Phnom Penh City Hall Hoping to Turn Garbage Into Electricity

The Phnom Penh Municipal Government on Thursday signed a memorandum of understanding (MOU) with Inter Far East Engineering Public Company Limited of Thailand to study the feasibility of turning the city’s waste into energy, according to a notice posted on the municipality’s website.

Mean Chanyada, the city’s deputy director of administration, said in the statement that the amount of garbage collected each day across Phnom Penh was expected to jump from 1,300 tons now to 2,000 tons by 2018.

“The quantity of garbage that has increased in Phnom Penh at the present has made problems and will affect the city environment if we don’t pay attention,​” he said.

City Hall spokesman Long Dimanche said the MOU was a preliminary agreement for study and research and that the city hoped to find another five companies—or more—whose proposals would all be compared.

At Thursday’s MOU signing, Far East Engineering director Wichai Thavormwa Thanayon said the company’s plan would be groundbreaking.

“This MOU is a pioneer for recycling the garbage to electricity so that 200 tons of waste could be used to create five megawatts of electricity each day,” he said, according to the statement.
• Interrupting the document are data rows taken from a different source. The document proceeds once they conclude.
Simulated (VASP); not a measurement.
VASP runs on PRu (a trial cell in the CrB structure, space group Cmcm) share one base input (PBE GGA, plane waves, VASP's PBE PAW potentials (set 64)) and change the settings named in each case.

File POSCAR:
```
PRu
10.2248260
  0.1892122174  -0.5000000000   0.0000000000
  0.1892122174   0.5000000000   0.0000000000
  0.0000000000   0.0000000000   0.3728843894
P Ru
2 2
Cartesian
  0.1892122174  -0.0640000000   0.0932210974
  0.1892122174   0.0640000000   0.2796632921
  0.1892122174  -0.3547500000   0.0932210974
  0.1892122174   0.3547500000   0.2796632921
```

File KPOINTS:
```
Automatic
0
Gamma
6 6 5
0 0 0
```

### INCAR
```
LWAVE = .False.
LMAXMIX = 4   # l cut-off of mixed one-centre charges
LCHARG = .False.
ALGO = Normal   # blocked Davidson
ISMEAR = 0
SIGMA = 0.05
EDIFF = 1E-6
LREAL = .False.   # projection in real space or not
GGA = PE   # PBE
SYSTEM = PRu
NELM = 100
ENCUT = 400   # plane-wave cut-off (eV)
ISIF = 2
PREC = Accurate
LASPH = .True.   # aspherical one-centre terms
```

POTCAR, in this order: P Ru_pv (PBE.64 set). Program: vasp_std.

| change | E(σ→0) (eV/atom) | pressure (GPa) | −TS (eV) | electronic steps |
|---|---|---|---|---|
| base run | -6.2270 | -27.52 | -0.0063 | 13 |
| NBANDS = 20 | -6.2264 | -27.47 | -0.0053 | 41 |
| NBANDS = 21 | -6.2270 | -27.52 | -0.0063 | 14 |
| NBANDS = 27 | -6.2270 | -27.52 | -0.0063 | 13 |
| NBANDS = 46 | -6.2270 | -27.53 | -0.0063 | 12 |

Inter Far East Engineering Public Company Limited has only recently moved into the alternative energy business. In April, it acquired True Energy Power Lopburi Company Limited, which operates a biomass power plant in Thailand’s Lopburi province with a capacity of 6.8 MW.

Thailand, however, offers considerable tax breaks to companies investing in renewable energy projects, something Phnom Penh City Hall has so far failed to do, said Yang Saing Koma, president of local agricultural NGO Cedac.

“Phnom Penh’s garbage problem is a serious one, so it is a positive to find ways to solve it. But so far, [City Hall] has struggled to encourage enterprises into recycling projects such as composting and biomass,” he said.

“If they wish to replicate what is happening in Thailand, they need to offer similar concessions such as tax incentives.”